In the four years since the BJP came to power, it has led many successful operations to rescue Indian citizens from extremists. In the case of the 39 killed in the Middle East, the external affairs minister made several statements in Parliament, claiming the hostages were alive. The intention might have been to avoid anguish to the victims’ kin, but in the end it turned out to be counterproductive as they came to know of the deaths on TV. The minister should have just said that the hostages were missing and the government was doing its best.
Lal Singh, Amritsar
This is about Talmiz Ahmed’s column on the fate of the 39 Indians who were killed by ISIS in Mosul, Iraq (No Quarter For The Innocent, April 2). It’s unbelievable that despite having a diplomatic mission in Baghdad, our government was totally in the dark about the fate of the Indians four years ago. It’s another instance of our intelligence failure. Had the government followed up what Harjit Masih (the lone survivor of the carnage) had revealed—that all were killed by ISIS in 2014 itself, at least their bodies could have been brought home earlier, instead of serving false hope to their hapless families.
K.P. Rajan, Mumbai
Such tragedies happen in conflict-ridden areas like Iraq, more so when a murderous group like ISIS operates with impunity. What is unacceptable is how the external affairs ministry gave hope to the families and told them that efforts were on to locate the men, while dismissing media reports and the account of the lone survivor. It seems there was no urgency on the part of the government to find out the facts, granted that it was fiendishly difficult to do so in a strife-torn country. As it is, when the news was broken a few days back, it came as an utter shock to the relatives, who were living under some hope up till this point.

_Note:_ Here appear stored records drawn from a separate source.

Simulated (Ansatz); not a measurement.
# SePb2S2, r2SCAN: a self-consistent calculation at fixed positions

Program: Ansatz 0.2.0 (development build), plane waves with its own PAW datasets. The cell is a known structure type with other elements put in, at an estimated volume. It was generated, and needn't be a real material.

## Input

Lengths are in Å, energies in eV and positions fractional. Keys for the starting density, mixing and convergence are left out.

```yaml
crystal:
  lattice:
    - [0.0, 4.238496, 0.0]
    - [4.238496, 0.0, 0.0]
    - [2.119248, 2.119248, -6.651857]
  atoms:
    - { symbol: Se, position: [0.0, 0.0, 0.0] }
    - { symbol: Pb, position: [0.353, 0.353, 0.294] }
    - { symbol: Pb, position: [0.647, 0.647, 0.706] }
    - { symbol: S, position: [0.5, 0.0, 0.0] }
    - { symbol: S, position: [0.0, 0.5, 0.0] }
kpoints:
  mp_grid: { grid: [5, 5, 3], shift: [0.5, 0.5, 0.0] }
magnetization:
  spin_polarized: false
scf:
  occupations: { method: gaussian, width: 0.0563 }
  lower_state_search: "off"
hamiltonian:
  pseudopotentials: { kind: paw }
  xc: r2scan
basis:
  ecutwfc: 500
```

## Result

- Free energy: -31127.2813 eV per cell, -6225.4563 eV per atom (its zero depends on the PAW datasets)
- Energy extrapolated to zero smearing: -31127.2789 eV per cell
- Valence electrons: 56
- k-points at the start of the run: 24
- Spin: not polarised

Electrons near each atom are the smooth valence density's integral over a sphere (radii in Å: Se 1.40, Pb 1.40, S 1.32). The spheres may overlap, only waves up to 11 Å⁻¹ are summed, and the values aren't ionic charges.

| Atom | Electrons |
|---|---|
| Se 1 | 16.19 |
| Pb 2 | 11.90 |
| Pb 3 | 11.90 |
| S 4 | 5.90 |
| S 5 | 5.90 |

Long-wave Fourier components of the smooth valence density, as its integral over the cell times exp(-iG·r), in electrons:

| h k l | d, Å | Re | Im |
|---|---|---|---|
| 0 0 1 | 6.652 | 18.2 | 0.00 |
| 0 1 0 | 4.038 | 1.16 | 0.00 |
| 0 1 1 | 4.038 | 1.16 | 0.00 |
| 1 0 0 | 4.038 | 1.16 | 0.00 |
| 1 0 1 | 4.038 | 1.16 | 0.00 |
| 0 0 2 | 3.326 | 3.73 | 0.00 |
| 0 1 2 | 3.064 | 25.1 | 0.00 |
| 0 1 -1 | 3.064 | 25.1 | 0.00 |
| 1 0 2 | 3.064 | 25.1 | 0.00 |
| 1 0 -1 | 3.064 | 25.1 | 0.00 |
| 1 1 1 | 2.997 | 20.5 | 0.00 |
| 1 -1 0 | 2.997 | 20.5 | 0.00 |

K.R. Srinivasan, Secunderabad
The ‘land scam’ controversy has embarrassed not just the top Catholic clergy in Kerala, but a chunk of the state’s Christian community (Sheep Call The Shepherd Wolf, April 2). The laity has all the rights to know the business deals taking place in bishops’ houses, as the Church’s properties, institutions and other wealth all ultimately come from the contributions of laymen. The Church Act proposed by the Law Reforms Commission has to be implemented, as the clergy have no right to manipulate the finances.
P.A. Jacob, Muscat
I write about the story on how West Bengal CM Mamata Banerjee is trying to cobble together a federal front for the 2019 Lok Sabha polls to counter the march of the BJP (Sister’s Need For Unity, April 2). It’s high time that the CPI(M)’s senior leadership rethought their strategy to halt the juggernaut of Hindutva forces, and stopped keeping the Trinamool and the Congress at arm’s length citing ‘ideological differences’. Actually, had they allied with the Congress, they would not have lost so badly in Tripura. To bolster the fight against the BJP’s aggressive posturing in Bengal, the Left should swallow their ego and knit an alliance of progressive liberals, even if it means playing second fiddle to Mamata. Didi’s efforts in this direction should not be blunted by stubborn Marxist intellectuals.
Shailendra Dasari, Ballary
If a federal front can be mounted against the NDA, and if it can edge past the BJP in the 2019 polls, then Mamata could actually become prime minister with the help of regional chieftains like Sharad Pawar, Chandrababu Naidu and K. Chandrasekhara Rao, with the Congress lending outside support. But will it happen? Narendra Modi has a huge party apparatus, including the trained and dedicated RSS, which has expanded its footprints all over the country. But Mamata will have to bend backwards to assuage the egos of the regional supremos if she has any ambition to claim leadership.